A search using .... ground rod resistance earth .... on www.google.com produced the following useful sites

http://www.ees-group.co.uk/downloads/LEC-Green-%20Grounding%20Manual.pdf
....... good on theory, modification of soil with salts ( NaCl, table salt ), and multi-rod spacing
http://www.eng-tips.com/viewthread.cfm?qid=21381&page=8
....... interesting, to an extent surface area should make a difference, one person claims 1 ohm
http://www.hubbellpowersystems.com/powertest/tips_news/pdfs_best/05-2002.pdf
....... some theory, values, errosion of rod, galvanized
http://www.www.mikeholt.com/codeforum/ultimatebb.php?ubb=get_topic;f=18;t=004764
....... several different contributers, a question on worms getting fried
http://www.msha.gov/S&HINFO/TECHRPT/GROUND/GROUNDRE.HTM
....... gov report, tough to get as low as 5 ohms, good discussion on how to
....... measure rod to ground resistance


My conclusion from all this is that:

It is on average tough to get down to 5 ohms resistance to earth ground thru a single ground rod. This in my opinion is nowhere low enough to do much for reduction of ground noise. Thus, do not use or expect any great benefit from supplementary ground rods at CNC machines.

Thus, use heavy copper wire or bus bars for a ground system. I think you need to look at dc resistance more in the range of 0.01 to 0.001 ohms for this ground system. Inductance of the ground system will probably be dominate for high frequency noise ( 10 kH to 100 kH ). Let's make a wild guess on inductance at 30 microhenrys ( inductive reactance = 2 * Pi * f * L ), at 10 kHz this is 3.77 ohms, and at 100 kHz it is 37.7 ohms. On one of our machines I have measured 0.2 amp rms safety ground current under very light load (engraving). Thus you can see that inductance can be very important. The reason for wanting low dc resistance is to keep voltages low when someone shorts a hot wire to the machine and causes hundreds of amps of short circuit ground current.

Or use isolated means, like optoisolators, to communicate RS232 to the CNC and use the minimum safety ground required by code.
===========================================

Why is a DIRECT RS232 to RS232 connection risky?

1. Direct connection means you directly run several copper wires from one machine RS232 connector to another (for example a computer to CNC). For safety reasons all CNCs and computers and other devices have their chassis or enclosure tied to a safety electrical ground. The exception is things that are labeled "double insulated" for example many electric drills. Laptop computer internal common is not usually tied to ac power ground and is isolated by a "wall" transformer or equivalent, or using it in battery mode.

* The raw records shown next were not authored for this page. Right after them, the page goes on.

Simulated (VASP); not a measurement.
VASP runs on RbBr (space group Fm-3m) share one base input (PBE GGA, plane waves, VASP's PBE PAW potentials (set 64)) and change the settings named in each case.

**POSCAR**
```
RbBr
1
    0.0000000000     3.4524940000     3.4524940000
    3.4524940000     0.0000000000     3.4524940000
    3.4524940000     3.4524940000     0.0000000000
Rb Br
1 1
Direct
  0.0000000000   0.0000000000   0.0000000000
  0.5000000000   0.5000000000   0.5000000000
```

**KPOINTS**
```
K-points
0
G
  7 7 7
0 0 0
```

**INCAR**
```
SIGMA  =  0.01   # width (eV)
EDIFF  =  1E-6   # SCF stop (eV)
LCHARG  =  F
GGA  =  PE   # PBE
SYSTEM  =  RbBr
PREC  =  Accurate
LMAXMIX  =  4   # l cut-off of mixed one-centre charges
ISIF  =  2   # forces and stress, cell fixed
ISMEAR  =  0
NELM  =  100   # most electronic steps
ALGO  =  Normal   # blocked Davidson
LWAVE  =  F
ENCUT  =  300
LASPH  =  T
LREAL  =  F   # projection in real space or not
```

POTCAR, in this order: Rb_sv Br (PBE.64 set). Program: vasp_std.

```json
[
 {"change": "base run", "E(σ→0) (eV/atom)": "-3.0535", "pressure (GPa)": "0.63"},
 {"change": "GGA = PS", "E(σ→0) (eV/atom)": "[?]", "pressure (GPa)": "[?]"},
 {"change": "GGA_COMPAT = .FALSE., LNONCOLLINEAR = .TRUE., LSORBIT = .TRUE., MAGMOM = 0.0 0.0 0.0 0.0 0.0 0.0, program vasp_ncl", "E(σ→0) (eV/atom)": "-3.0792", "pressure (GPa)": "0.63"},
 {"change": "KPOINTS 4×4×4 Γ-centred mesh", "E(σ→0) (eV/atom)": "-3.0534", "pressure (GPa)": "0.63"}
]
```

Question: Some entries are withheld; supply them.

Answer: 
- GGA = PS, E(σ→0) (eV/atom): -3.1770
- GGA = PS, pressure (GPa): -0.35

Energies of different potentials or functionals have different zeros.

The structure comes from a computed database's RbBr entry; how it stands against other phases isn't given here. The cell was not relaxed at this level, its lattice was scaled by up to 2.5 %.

2. Assumptions for the following discussion. Your 120, 240, 480 vac main power source is from a transformer. At your main circuit breaker box the "transformer neutral", "earth grounding system", all "branch circuit neutral" wires, and all "safety ground" wires are connected together.

In any branch circuit from this breaker box the "safety ground", "netural", and "hot" wires are of equal diameter. This is to provide equal resistances in the following example, but also is required by code. If the safety ground wire is smaller the problems get even worse (old installations).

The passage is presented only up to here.